Question

A, B, C and D are four points on a hemispherical cup placed inverted on the ground. Diameter BC = 360 cm and AE = `R/3` (R is the radius of the cup). A small spherical mass of 500 g at rest at the point A slides down along the smooth surface of the cup. Assuming there is no loss of energy, calculate its:

1. Potential Energy at A relative to B.
2. Speed at point B (lowest point).
3. Kinetic Energy at D (g = 10 ms⁻²).

Answer 1

Given: Diameter = 360 cm = 3.6 m

Radius (R) = 1.8 m

Mass of the sphere (m) = 500 g = 0.5 kg

AE = `R/3 = 1.8/3`​ = 0.6 m

Acceleration due to gravity (g) = 10 ms⁻²

Condition: No energy loss so energy is conserved.

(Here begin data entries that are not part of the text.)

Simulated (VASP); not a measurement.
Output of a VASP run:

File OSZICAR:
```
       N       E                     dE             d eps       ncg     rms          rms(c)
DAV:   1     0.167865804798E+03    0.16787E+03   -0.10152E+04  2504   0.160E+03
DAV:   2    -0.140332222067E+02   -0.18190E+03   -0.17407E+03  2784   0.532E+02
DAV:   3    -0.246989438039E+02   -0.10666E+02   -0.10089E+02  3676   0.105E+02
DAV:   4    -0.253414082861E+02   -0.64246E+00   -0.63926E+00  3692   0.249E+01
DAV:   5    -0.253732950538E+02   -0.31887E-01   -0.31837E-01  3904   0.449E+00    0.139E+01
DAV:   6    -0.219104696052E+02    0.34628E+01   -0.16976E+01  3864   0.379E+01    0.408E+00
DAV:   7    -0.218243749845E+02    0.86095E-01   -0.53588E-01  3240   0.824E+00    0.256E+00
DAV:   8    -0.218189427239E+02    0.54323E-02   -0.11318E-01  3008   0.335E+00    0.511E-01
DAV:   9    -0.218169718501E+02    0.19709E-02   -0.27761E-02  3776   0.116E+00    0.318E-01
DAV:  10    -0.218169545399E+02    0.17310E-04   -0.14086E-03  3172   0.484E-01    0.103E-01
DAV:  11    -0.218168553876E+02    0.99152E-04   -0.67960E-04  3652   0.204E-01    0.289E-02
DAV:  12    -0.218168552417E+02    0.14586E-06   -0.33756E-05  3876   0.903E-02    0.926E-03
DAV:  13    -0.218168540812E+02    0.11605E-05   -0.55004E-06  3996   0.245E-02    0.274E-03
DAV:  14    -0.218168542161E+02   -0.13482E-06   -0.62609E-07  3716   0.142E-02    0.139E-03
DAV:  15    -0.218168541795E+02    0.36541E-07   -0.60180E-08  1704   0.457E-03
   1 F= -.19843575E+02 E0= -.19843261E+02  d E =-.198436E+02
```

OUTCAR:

a. As, point B is on the ground, then

Height of point A relative to point B = radius of hemisphere (R) = 1.8 m

Potential energy U_A at A relative to B is given by,

U_A = m × g × R

Substituting the values we get,

U_A = 0.5 × 10 × 1.8

⇒ U_A = 9 J

Hence, the potential energy at point A relative to point B is 9 J.

b. As there are no energy losses, total mechanical energy is the same at all points of the path due to conservation of mechanical energy and all the potential energy at point A will be converted to kinetic energy at point B.

Let the speed at point B be ‘v_B’.

Then,

Kinetic energy at B = U_A

⇒ `1/2 (mv_B)^2`

⇒ `1/2 xx 0.5 xx (v_B)^2`

⇒ `(v_B)^2 = (2 xx 9)/0.5`

⇒ `(v_B)^2` = 36

⇒ v_B = `sqrt36`

⇒ v_B = 6 ms⁻¹

So, the speed at point B is 6 ms⁻¹.

c. As points D and E are on the same height, at these points their potential and kinetic energies are equal, i.e.,

Potential energy at point D = Potential energy at point E

Kinetic energy at point D = Kinetic energy at point E

Now,

Distance of point D from the ground = R − AE = 1.8 − 0.6 = 1.2 m

Thus, potential energy at point D = mg × 1.2 = 0.5 × 10 × 1.2 = 6 J

Mechanical energy at point D = Potential energy at point D + Kinetic energy at point D

As, mechanical energy is conserved,

Mechanical energy at point D = Potential energy at point A

⇒ Potential energy at point D + Kinetic energy at point D = 9

⇒ 6 + Kinetic energy at point D = 9

⇒ Kinetic energy at point D = 9 − 6 = 3 J

So, kinetic energy at point D is 3 J.